Visa problems have prevented international entrepreneurs, employees of tech startups and major tech businesses from attending the annual Web Summit event held in Dublin, Ireland. The Summit, held between 3-5 November, is an opportunity for tech businesses to network. Problems with paperwork are understood to be the reason behind the visa delays and rejections.
Web Summit organisers' email about visa issues
An email, sent out on 2 November 2015 by the organisers of the 2015 Web Summit, informed delegates attending the event that a number of attendees had encountered problems with their visa applications. An excerpt from the email read: "In the previous ten days, a number of visas for our attendees, employees and speakers have been denied or delayed."
The email added: "Please be mindful that all your paperwork needs to be in order, especially if you're travelling to Dublin from China or India." However, no further details were provided.
Similar visa problems during the previous 2014 Web Summit
Anurag Rathor is the founder of Zify, a startup business that enables people to share car journeys. He was denied a visit visa for the 2014 conference. In an interview with Techworld, Rathor explained that he'd spent €3,000 on his visa application.
Based in Hyberedad, India, Rathor said that the application was rejected by the UK government due to 'complications with a hotel in Dublin that was listed as his startup's accommodation during the event.' Commenting on the 2015 conference, Rathor said: "I took the decision not to attend this year…Last year was pathetic." The UK visa enables him to visit both the UK and Ireland under the British-Irish visa scheme for Indian and Chinese nationals.
British-Irish visa scheme for Indians and Chinese
The UK and Ireland have a joint visa scheme that enables Indian and Chinese visitors with a visa to one Country to visit both Countries. However, there can be delays in the processing of visit visas.

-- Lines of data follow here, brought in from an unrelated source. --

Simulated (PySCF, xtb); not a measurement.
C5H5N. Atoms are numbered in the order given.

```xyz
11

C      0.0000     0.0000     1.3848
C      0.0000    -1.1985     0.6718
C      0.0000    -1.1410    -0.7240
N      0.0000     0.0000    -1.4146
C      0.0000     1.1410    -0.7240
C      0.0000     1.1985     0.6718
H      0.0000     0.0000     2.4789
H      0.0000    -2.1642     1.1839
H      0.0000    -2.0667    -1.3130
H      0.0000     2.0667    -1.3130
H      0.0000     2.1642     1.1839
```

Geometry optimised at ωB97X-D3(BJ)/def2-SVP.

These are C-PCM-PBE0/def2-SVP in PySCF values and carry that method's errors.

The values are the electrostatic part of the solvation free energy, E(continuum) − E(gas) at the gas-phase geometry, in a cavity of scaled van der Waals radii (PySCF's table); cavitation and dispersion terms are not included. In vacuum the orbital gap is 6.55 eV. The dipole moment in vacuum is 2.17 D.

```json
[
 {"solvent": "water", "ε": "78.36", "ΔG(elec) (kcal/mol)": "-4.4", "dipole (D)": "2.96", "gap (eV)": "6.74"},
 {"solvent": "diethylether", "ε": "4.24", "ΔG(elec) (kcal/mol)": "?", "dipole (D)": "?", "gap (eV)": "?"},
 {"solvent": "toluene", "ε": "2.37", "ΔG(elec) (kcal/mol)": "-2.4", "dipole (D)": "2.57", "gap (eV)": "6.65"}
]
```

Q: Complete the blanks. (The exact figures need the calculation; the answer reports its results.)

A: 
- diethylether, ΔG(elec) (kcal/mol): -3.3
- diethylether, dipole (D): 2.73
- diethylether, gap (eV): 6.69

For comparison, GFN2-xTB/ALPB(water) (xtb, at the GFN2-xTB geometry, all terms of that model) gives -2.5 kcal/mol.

UK Immigration Tier 2 Visa and Tier 1 Scheme also criticised
There are also concerns about the difficulties that companies in the UK have in recruiting staff from outside the EU. According to Techworld, government body Tech City UK were given powers to endorse up to 200 individuals annually for the tier 1 exceptional talent visa. However, during the last year only seven have received an endorsement.
Companies such as Google UK have run into problems recruiting talent from overseas because they had been told by the government in June 2015 that the monthly allocation of Certificates of sponsorship for the tier 2 visa scheme had run out, said Techworld.
In future it seems that the Tier 1 Exceptional Talent Visa, will have an option for companies to recruit five non-EU personnel at once, known as a 'team application.' However, while welcome, this is unlikely to make much difference in reducing the skills shortage.
In 2014, employees of Box, Facebook, Google and Microsoft were some of the 22,119 IT people in attendance at the annual event. Fortunately despite visa problems there were about 42,000 attendees more than ever before at the web summit in Dublin.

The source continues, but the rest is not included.